There is also the tensor product which has the properties of "multiplication". Let $V_1$ and $V_2$ be two vector spaces. The tensor product $\otimes: V_1 \times V_2 \rightarrow V_1 \otimes V_2$ constructs a new vector space $V_1 \otimes V_2$ with the map $(\xi_1,\xi_2) \rightarrow \xi_1 \cdot \xi_2$ which can be defined as the set of formal linear combinations $\xi_1 \otimes \xi_2$ subject to the conditions:

$(i)$ $\xi_1 \cdot \xi_2$ is linear in both variables $\xi_1$ and $\xi_2$.

$(ii)$ If $\lbrace e_{i_1} \rbrace$ and $\lbrace e_{i_2} \rbrace$ is a basis for $V_1$ and $V_2$ respectively then $e_{i_1} \otimes e_{i_2}$ is a basis for $V_1 \otimes V_2$.
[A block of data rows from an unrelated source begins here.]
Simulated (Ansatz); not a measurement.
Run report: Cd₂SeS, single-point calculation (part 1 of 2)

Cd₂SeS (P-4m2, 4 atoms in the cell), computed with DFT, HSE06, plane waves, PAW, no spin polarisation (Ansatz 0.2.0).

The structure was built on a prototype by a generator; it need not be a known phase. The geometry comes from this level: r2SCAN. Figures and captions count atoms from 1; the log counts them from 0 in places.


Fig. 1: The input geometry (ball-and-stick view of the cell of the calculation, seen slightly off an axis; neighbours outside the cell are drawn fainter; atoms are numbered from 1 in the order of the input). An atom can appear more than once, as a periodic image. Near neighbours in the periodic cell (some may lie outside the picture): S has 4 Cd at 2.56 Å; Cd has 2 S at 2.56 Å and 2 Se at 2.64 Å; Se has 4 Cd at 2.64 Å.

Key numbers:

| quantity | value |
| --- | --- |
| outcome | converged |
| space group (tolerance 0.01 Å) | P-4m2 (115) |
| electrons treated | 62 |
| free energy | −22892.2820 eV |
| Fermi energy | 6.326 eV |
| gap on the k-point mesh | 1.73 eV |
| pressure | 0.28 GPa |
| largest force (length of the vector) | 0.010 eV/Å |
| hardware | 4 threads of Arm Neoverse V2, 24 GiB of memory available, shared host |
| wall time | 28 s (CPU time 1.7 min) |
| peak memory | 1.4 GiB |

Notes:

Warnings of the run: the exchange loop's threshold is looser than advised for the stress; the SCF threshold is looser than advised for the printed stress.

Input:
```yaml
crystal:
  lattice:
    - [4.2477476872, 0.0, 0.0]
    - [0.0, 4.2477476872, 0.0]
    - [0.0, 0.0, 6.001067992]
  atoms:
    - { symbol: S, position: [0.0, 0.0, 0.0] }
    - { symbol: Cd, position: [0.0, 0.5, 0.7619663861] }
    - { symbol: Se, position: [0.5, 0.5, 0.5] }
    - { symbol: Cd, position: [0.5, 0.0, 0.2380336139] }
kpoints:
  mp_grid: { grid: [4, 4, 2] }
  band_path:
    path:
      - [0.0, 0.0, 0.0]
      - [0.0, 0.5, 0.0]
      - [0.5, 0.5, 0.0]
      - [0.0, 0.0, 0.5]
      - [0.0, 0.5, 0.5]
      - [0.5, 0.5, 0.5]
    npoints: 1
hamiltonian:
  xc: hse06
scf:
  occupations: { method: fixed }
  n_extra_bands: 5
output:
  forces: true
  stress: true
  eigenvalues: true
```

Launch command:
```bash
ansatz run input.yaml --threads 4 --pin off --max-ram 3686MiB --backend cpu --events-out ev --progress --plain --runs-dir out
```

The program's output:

We can show that this space exits and is unique. By condition $(ii)$ we have: $$ \dim(V_1 \otimes V_2) = \dim(V_1)\cdot \dim(V_2) $$

Now let $\rho^1\colon G \rightarrow GL(V_1)$ and $\rho^2\colon G \rightarrow GL(V_2)$ be two linear representations of a group $G$. For $s \in G$, define an element $\rho_s$ of $GL(V_1 \otimes V_2)$ by the condition: $$ \rho_s(\xi_1 \cdot \xi_2) = \rho_s^1(\xi_1)\cdot \rho_s^2(\xi_2) \quad \text{for } \xi_1 \in V,\; \xi_2 \in V_2. $$

We write: $$ \rho_s = \rho_s^1 \otimes \rho_s^2 $$

The $\rho_s$ above defines a linear representation of $G$ in $V_1 \otimes V_2$ which is called the tensor product of the given representations.

Defining the above using matrix notation:

let $\lbrace e_{i_1} \rbrace$ be a basis for $V_1$ and let $r_{i_1j_1}(s)$ be the matrix of $\rho_s^1$ with respect to this basis, define $\lbrace e_{i_2} \rbrace$ and $r_{i_2j_2}(s)$ in a similar manner. Now we have: $$ \rho_s^1(e_{i_1}) = \sum_{i_1} r_{i_1j_1}(s) \cdot e_{i_1}, \qquad \rho_s^2(e_{i_2}) = \sum_{i_2} r_{i_2j_2}(s) \cdot e_{i_2} $$

which implies: $$ \rho_s(e_{i_1}\cdot e_{i_2}) = \sum_{i_1,i_2} r_{i_1j_1}(s) \cdot r_{i_2j_2}(s)\cdot e_{i_1} \cdot e_{i_2} $$

Consequently the matrix of $\rho_s$ is $(r_{i_1j_1}(s) \cdot r_{i_2j_2}(s))$ which is the tensor product of the matrices $\rho_s^1$ and $\rho_s^2$.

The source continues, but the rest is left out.